True, Mr Clinton’s moment of self-reproach was also, characteristically, an oblique tilt at the current occupants of the White House. But its real intent was much cannier than that. It was, in his own terms, the most direct way he could find to address the issue that will probably be the determining factor in this presidential election — whether John Kerry has the character to be president at a time of national peril.
That, in short has been the challenge of the Democrats this week in Boston and it will be Mr Kerry’s main objective when he steps up to the podium tonight.
It is beyond dispute now that George W. Bush is in mortal political danger. If the November election were a referendum on the incumbent, he would almost certainly lose it. Instability in Iraq, the failure to find weapons of mass destruction and an economy that steadfastly refuses to roar back to life represent too many strikes against him.
But when they vote in November, Americans will be asked not if they want to replace Mr Bush, but if they want to replace Mr Bush with Mr Kerry. It is when confronted with that choice that the worm of doubt twists in the voter’s mind and the hand that is poised to sign Mr Bush’s political death warrant is stayed.
Mr Kerry’s main weakness is not that he is a bit boring, though he is. His speeches have been described as eye-crossingly dull. But voters have elected dull men before. Nor is his principal failing his aloofness, though he is that too. It is not even that he looks like an old-fashioned Massachusetts liberal in the mould of Ted Kennedy or Michael Dukakis — his record is more complex than that.
The real problem is precisely this complexity, and what it says about the character of Mr Kerry. Over a long career, the Massachusetts senator has certainly registered a disquieting tendency to shift positions, to vacillate, to argue both sides of the case. He has given the impression that having made a decision on a subject, he likes to go back and make another one just to make sure all angles are covered. These may be sound qualities in a lawyer or a philosophy professor, but in a war president they look like terminal weakness.
He was a strong voice in favour of free trade for years, but now says he would reconsider open trade deals with other countries. He voted against war in Iraq in 1991, after Saddam Hussein’s tanks had stormed through an American ally’s territory. But he voted in favour of war in 2002, on the controversial ground of pre-emptive need.
Most damagingly of all (according even to some of his own advisers), having voted for the 2002 war resolution, less than a year later he voted against a measure to give the necessary $87billionn funding to finance continued military operations there. His explanation, like all fateful cover-ups through history, was worse than the original crime: “I actually did vote for the $87billion before I voted against it,” he said.

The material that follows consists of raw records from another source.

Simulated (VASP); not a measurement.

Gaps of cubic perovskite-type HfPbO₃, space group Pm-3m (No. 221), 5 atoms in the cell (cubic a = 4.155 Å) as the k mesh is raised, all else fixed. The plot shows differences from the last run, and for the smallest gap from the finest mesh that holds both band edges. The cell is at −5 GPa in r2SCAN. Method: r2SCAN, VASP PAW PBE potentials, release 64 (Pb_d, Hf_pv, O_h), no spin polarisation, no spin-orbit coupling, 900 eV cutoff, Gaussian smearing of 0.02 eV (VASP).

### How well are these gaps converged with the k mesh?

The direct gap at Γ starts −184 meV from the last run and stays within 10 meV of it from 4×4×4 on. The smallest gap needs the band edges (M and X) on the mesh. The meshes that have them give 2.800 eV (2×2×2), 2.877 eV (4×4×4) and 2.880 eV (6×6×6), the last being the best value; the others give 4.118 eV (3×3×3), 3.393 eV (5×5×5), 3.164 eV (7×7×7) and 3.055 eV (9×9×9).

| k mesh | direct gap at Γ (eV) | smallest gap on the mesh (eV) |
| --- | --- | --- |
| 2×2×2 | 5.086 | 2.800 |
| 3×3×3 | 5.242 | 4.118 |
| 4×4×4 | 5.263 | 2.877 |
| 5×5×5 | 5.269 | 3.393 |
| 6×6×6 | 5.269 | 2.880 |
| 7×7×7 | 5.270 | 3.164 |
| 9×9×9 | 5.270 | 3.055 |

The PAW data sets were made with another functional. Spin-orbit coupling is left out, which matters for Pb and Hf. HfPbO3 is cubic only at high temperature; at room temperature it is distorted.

Some of Mr Kerry’s inconsistency can be attributed to cynical political calculation. His vote on the $87billion came at the height of Howard Dean’s surge in the Democratic primary. The judgment was that it would have been political suicide for him to vote for it.
Cynical political opportunism over the nation’s defence might be deemed troubling enough. But, in fairness to Mr Kerry, his bigger problem seems to be that there is something much more honest about his indecision. He genuinely seems conflicted on great matters of policy and this often stems from exquisite tussles with a complex conscience.